The UK Soil Association announced this week that organic standards have had a major facelift, for the first time in 10 years. According to a statement released by the agency the standards have been completely redesigned and re-written in a clearer language and are now available in ready-to-file chapters.
Guidance notes have been added to aid interpretation or explain the reasons for certain standards. In addition a number of new standards and sections have been incorporated. Clear distinctions have been made in the text between the standards (which are obligatory) and recommended best practice.
All common labelling standards have been brought in to one section. New standards insist that the country of origin of single ingredient products must be indicated, juice made from concentrate must be stated on the front of pack, and the percentage of added water made clear.
Recommended practices include that labels show: processing methods that are not clear from the nature of the product, such as homogenisation, ultra-heat treatment, par-baked and electrical tenderisation of meat; the country of origin of primary ingredients; all ingredients - for example, salt containing anti-caking agent should be identified.
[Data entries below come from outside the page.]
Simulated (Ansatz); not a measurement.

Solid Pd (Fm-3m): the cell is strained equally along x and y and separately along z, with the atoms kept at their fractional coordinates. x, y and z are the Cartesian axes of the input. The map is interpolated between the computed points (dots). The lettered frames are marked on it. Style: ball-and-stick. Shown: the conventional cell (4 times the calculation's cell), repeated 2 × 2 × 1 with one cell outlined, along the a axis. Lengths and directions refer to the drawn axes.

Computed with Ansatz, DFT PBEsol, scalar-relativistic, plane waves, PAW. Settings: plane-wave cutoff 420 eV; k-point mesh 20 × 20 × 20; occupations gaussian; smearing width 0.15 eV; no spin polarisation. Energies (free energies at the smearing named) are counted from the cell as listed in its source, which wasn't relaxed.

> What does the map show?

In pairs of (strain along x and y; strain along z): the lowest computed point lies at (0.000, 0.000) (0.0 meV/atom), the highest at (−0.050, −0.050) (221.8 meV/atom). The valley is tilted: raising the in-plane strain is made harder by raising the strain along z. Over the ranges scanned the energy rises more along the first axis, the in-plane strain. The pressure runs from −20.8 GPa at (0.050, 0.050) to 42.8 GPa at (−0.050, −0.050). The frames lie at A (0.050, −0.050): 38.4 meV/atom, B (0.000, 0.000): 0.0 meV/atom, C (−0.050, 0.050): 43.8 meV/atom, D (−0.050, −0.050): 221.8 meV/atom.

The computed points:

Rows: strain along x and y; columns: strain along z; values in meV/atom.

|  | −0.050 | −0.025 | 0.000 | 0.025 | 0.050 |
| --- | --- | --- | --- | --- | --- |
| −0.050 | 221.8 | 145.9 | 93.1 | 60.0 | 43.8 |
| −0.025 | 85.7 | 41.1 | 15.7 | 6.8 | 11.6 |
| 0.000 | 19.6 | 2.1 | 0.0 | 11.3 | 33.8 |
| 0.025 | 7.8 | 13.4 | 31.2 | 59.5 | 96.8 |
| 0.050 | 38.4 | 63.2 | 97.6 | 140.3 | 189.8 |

Measures to safeguard the environment on organic farms - in addition to those inherent in the system - have been expanded. Farmers are now required to draw up an environmental map of their holding, within a reasonable timeframe. Key environmental features, such as species-rich pasture, undrained meadows, ancient hedges, ponds and archeological features, must be identified so that they can be managed appropriately; avoid any operations that may damage conservation sites, except with the consent of the relevant conservation agency; avoid seeding clover into pastures 'recognised' as of conservation importance. Clover increases nitrogen fixation and therefore the fertility of the pasture - pastures of conservation importance tend to be low fertility.
The Soil Association has also made, the organisation claims, the first serious attempt in the world to set comprehensive standards for gathering plants from the wild that may then be sold as organic. This is a rapidly growing new area with strong demand from the herbal and toiletries industries, which has the potential to threaten endangered species and sensitive wild environments.